A Dream Deferred | HBCU Conference 2024

Black Educators on the Value of an Inclusive AP Program

Attendee in the crowd at A Dream Deferred

Black students benefit from having Black educators at the head of the classroom. That finding has remained true across decades of research, showing that students are more likely to succeed when they encounter teachers who share their background and life experiences.

During a powerful presentation at A Dream Deferred™, three Black women who lead Advanced Placement® classrooms and champion equity efforts at Homewood-Flossmoor Community High School in the Chicago suburbs called for more educators of color in AP courses.

Black teachers are especially attentive to inclusivity in the curriculum. We know the importance of understanding multiple stories and narratives.

Catherine Ross-Cook, Diversity, Equity, and Inclusion Coordinator, Homewood-Flossmoor Community High School

If schools are serious about closing persistent racial gaps in AP participation, Black educators are a critical part of the solution, said Krystal Davis, an AP teacher and education pathway coordinator.

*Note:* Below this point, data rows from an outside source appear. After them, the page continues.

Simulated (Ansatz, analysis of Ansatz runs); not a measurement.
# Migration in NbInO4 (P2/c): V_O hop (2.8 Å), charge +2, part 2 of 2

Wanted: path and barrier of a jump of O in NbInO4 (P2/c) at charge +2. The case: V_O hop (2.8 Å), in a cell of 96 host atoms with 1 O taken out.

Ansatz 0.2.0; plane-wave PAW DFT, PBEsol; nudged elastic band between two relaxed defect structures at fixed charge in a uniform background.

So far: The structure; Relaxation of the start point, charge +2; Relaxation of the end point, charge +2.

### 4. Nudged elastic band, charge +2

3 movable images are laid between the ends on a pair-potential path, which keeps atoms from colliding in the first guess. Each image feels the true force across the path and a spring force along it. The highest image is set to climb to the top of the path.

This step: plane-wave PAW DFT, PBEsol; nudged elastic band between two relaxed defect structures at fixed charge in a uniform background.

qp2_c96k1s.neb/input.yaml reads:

“We are able to build real relationships with our students,” she said, “We’re able to motivate them, make them want to take our classes.”

It’s a matter of both straightforward inspiration—teachers who serve as models of Black excellence and academic confidence—and providing culturally responsive forms of student engagement and support, Krystal Davis explained.

She talked about the deep discussions she’s been able to host around issues of race, history, trauma, recognition—all themes that come up throughout her courses on literature and history. “We provide the space for students to have those hard conversations in and out of the classroom,” she said. Students encounter all kinds of difficult subjects or harsh language in popular culture—in music, online, in everyday conversation—and she wants them to ask deeper questions about where those issues originate. “Always asking, ‘Do you know the context behind that?’ It helps them develop this racial stamina.”

School leaders need to make room for teachers who can code-switch and make authentic connections with students from different backgrounds. As an example, Krystal Davis cited her decision to wear customized Converse sneakers to school, something that sparked conversation and recognition among her students but prompted some colleagues to question her professionalism.

“There’s respectability politics that show up for us even in how we show up for one another,” said Catherine Ross-Cook, diversity, equity, and inclusion coordinator at Homewood-Flossmoor. Giving Black educators ample opportunity to collaborate, talk, and offer mutual support is important in building a strong school culture, she added.

Terri Davis, another AP teacher at Homewood-Flossmoor, emphasized how valuable it has been to have Black colleagues who can share the burden of mentoring Black students and navigating challenges in adapting curriculum to fit student interests. That support allows her to cope with hard moments and focus on bringing joy and curiosity to the classroom, Davis said.

She likes to offer students the same advice she got from her dad: “If you have not learned anything new today, you have basically wasted your time.” She also passes on her belief that learning is easier in a classroom where students feel safe enough to talk and share.